The Slovak cabinet passed several amendments to the Labour Code, the Employment Law and the Housing Contribution Law on August 18, paving the way for deep cuts in social benefits.
The revision to the employment law cuts the maximum unemployment benefit from 5,400 Slovak crowns ($130) per month to 4,500 crowns ($107).
The term of eligibility for receiving these benefits has been cut from one year to nine months.
The revision also reduces the basis for the calculation of unemployment benefits from the current 60% of average income to 50% of this sum in the first three months, and from 50% to 45% in the remaining months. As Social Affairs Minister Peter Magvaši told a news conference after the cabinet meeting, these parameters are standard in neighbouring countries.
The cuts should save 1.2 billion crowns in unemployment expenditures in the year 2000. The revision also establishes a guarantee fund, which is to protect employees in case their employer becomes insolvent. The fund should launch operations on May 1, 2000, and contributions will be paid as of July 1, 2000.
The draft amendment to the Labour Code changes the current provision for mass layoffs of employees. A mass layoff will have to be announced 90 days in advance of the action, and the maximum number of released employees is set at 20. An employer will have to discuss the reasons, number, and structure of layoffs with trade unions two months in advance of the date.
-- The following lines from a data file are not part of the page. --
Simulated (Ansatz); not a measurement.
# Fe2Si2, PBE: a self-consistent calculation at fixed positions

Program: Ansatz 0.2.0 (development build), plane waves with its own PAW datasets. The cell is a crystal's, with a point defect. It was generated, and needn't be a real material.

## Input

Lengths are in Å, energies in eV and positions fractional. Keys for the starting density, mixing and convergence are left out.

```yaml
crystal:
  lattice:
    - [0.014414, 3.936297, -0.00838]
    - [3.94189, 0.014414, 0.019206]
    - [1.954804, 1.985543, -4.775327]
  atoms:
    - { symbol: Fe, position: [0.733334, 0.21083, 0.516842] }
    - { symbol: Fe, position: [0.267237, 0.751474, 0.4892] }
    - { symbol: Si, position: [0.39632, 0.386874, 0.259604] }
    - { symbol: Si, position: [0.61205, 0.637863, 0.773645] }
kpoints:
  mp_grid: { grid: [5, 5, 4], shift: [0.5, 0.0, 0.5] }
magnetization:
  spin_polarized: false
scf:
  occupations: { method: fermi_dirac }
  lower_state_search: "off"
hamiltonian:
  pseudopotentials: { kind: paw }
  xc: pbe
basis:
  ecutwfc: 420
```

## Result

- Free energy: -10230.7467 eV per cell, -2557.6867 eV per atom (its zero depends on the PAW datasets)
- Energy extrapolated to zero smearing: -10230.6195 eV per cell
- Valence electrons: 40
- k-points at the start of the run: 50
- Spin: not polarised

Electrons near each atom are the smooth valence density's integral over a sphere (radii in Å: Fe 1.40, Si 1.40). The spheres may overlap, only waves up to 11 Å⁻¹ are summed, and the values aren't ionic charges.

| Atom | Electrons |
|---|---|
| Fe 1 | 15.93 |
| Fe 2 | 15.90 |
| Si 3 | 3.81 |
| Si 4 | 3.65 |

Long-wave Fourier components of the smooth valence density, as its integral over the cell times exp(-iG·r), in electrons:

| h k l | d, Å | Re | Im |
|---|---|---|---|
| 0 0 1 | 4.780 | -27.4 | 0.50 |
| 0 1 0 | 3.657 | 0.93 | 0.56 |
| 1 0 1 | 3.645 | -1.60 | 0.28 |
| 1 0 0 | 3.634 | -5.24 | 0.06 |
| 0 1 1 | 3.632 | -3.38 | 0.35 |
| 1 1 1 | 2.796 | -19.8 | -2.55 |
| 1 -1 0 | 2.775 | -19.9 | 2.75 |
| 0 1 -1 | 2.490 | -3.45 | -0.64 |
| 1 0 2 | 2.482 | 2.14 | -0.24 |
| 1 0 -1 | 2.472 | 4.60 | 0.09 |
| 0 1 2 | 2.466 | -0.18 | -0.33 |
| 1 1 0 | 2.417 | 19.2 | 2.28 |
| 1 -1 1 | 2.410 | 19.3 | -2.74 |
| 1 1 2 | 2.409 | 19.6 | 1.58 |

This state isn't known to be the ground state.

The Housing Contribution Law will take effect in January 2000. The introduction of the contribution will raise state budget revenues by 1.7 billion crowns. According to Magvaši, it will affect 392,000 households, whose average contribution will be 700 crowns.
The contribution is to compensate for the increased cost of providing housing for low-income citizens. The first contributions are to be paid in January 2000.